What have I been up too lately? I’m not really sure. I’ll have to think back. Two weeks ago I finished a whole bunch of art cards. Those are little drawings or paintings done on paper that is the size of a baseball card. A piece of art to hold in your hand. I draw and/or paint them with various methods but this time I used my markers. I used a pencil too but markers were how I finished them.
To start the art cards I dipped into my sketchbooks to find some images I wanted to work with. I organized my sketches on the computer and set them up so that nine sketches could be printed on a single sheet of nine by twelve inch bristol paper. I printed out the sketches in blue line and then drew over them in order to make finished drawings. Next I scanned in those finished drawings and printed them out in blue line and finally worked over the blue line drawings with my color markers.

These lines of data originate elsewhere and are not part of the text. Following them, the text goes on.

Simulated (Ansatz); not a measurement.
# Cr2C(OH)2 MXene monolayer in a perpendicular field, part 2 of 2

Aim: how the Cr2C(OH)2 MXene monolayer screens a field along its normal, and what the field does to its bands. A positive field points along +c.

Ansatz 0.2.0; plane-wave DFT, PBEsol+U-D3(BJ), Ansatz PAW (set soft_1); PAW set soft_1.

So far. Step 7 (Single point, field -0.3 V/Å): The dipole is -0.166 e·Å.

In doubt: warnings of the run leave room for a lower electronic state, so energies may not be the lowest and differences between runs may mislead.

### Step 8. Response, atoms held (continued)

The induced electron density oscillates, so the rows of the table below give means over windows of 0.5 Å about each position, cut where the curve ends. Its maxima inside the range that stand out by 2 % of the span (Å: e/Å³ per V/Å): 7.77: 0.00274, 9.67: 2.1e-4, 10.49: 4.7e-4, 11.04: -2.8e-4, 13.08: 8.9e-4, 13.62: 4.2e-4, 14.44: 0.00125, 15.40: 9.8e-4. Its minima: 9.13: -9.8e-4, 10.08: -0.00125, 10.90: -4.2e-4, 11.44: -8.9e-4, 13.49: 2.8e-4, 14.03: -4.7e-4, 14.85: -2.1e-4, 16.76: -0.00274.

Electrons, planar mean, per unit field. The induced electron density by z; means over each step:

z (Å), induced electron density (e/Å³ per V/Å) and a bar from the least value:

Some of the art cards I made from already finished drawings. I’ve been scanning in all of my drawing for a decade and a half now so I have quite a vast library of images that I’ve made. Sometimes for these art cards I’ll flip through that library to see what catches my eye. Then I’ll repurpose all or part of a drawing for a new art card. It makes things go faster if the initial drawing is already done but I don’t always want to work with an image I’ve already made. That’s when I go back to my first method.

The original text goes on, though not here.